Sunday, December 27, 2009

Anonymous said...

When I blog, I am mindful of those who might be reading.

For example, I don't swear, much, because, well, I just might be surprised to find someone young, or old, who could be mortally offended by a "choice" word. I really don't think, "Well, I'd best not swear because someone at ________[church, work, home ...fill in the blank] might read this." Rather, I'm more concerned about the person who doesn't know me, know my heart, reading a swear word and concluding that I'm a potty mouth, or that bad words are the tip of the moral iceberg that constitutes who Joel is.

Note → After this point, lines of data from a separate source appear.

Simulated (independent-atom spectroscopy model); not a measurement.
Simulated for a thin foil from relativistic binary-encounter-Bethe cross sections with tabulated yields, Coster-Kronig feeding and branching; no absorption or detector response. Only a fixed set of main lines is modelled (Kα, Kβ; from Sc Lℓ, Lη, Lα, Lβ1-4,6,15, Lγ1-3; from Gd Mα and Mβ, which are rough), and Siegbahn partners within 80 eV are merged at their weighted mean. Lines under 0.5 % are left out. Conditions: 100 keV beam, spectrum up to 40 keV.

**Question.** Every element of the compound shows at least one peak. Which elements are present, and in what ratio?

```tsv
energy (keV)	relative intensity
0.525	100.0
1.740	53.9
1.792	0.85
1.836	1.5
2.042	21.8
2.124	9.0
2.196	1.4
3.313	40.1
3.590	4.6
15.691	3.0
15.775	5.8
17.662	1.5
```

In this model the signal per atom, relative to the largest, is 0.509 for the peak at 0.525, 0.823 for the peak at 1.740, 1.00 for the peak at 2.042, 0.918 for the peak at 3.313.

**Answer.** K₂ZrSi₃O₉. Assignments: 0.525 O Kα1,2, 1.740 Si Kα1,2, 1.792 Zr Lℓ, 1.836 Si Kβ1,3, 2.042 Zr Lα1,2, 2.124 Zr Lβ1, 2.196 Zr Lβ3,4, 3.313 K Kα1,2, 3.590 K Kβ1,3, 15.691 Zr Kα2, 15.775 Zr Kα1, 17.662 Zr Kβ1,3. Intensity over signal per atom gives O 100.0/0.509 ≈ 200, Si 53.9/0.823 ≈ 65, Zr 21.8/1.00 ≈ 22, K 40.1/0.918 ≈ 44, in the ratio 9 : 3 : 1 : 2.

I also don't expound at great lengths about my mental or emotional anguishes because,
1. sometimes running helps me sort through them and sometimes running only magnifies them,
2. I really don't anguish over much and to expound about it even a little may leave the occasional reader concerned that my inner being is like a little boat on an ocean of tumultuous waves, and then may feel compelled to help that little boat find some island of refuge, and
3. unless one writes really well about their anguishing, it tends to just sound like cry-baby-ass whining. Oops. Not being very mindful of my readers there.

I also try not to blog about anticipated runs. It feels like bragging about something I haven't done yet. There are bragging rights associated with a long run that every ultra runner is due. But to brag before doing is just plain bad taste.

There are lots of other thoughts that get tempered when I write, because I am thinking about you, the reader. However, a recent comment flipped this all on its head. The comment said, "Don't you love me[?]
You can see me here" and then left a url that I did not follow.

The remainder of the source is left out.